Class Segmenter


  • public final class Segmenter
    extends java.lang.Object
    The class that sentences the paragraphs into sentences and glues translated sentences together to form a paragraph.
    • Constructor Summary

      Constructors 
      Constructor Description
      Segmenter​(SRX srx)  
    • Method Summary

      All Methods Instance Methods Concrete Methods 
      Modifier and Type Method Description
      SRX getSRX()  
      java.lang.String glue​(Language sourceLang, Language targetLang, java.util.List<java.lang.String> sentences, java.util.List<java.lang.StringBuilder> spaces, java.util.List<Rule> brules)
      Glues segments back into a paragraph.
      java.util.List<java.lang.String> segment​(Language lang, java.lang.String paragraph, java.util.List<java.lang.StringBuilder> spaces, java.util.List<Rule> brules)
      Segments the paragraph to sentences according to currently setup rules.
      void segmentEntries​(boolean needResegment, Language sourceLang, java.lang.String sourceEntry, Language targetLang, java.lang.String targetEntry, java.util.List<java.lang.String> sourceSegments, java.util.List<java.lang.String> targetSegments)
      Segment source and target entries from TMX when counts are equals.
      • Methods inherited from class java.lang.Object

        equals, getClass, hashCode, notify, notifyAll, toString, wait, wait, wait
    • Constructor Detail

      • Segmenter

        public Segmenter​(SRX srx)
    • Method Detail

      • getSRX

        public SRX getSRX()
      • segment

        public java.util.List<java.lang.String> segment​(Language lang,
                                                        java.lang.String paragraph,
                                                        java.util.List<java.lang.StringBuilder> spaces,
                                                        java.util.List<Rule> brules)
        Segments the paragraph to sentences according to currently setup rules.

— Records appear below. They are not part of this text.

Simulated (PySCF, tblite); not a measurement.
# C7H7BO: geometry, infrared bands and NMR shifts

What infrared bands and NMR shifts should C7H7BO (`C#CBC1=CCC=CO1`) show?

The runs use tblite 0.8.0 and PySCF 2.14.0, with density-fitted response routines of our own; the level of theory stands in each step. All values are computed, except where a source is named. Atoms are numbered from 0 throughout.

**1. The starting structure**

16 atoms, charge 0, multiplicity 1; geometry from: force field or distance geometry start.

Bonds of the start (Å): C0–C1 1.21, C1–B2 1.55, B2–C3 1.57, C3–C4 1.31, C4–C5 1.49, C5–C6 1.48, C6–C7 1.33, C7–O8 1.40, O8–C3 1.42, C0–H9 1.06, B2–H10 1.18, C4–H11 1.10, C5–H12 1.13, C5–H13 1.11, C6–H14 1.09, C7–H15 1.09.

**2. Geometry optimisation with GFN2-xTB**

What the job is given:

        Bugfix for bug 83 : Sentences are returned without spaces in the beginning and at the end of a sentence.

        An additional list with space information is returned to be able to glue translation together with the same spaces between them as in original paragraph.

        Parameters:
        paragraph - the paragraph text
        spaces - list to store information about spaces between sentences (can be null)
        brules - list to store rules that account to breaks (can be null)
        Returns:
        list of sentences (String objects)
      • glue

        public java.lang.String glue​(Language sourceLang,
                                     Language targetLang,
                                     java.util.List<java.lang.String> sentences,
                                     java.util.List<java.lang.StringBuilder> spaces,
                                     java.util.List<Rule> brules)
        Glues segments back into a paragraph.

        As segments are returned by segment(Language, String, List, List) without spaces before and after them, this method adds spaces if needed:

        • For translation to non-space-delimited languages (Japanese, Chinese, Tibetan) it does not add any spaces.

          A special exceptions are the Break SRX rules that break on space, i.e. before and after patterns consist of spaces (they get trimmed to an empty string). For such rules all the spaces are added.

        • For translation from non-space-delimited languages it adds one space.
        • For all other language combinations it restores the spaces present before segmenting.
        Parameters:
        sentences - list of translated sentences
        spaces - information about spaces in original paragraph
        brules - rules that account to breaks
        Returns:
        glued translated paragraph
      • segmentEntries

        public void segmentEntries​(boolean needResegment,
                                   Language sourceLang,
                                   java.lang.String sourceEntry,
                                   Language targetLang,
                                   java.lang.String targetEntry,
                                   java.util.List<java.lang.String> sourceSegments,
                                   java.util.List<java.lang.String> targetSegments)
        Segment source and target entries from TMX when counts are equals.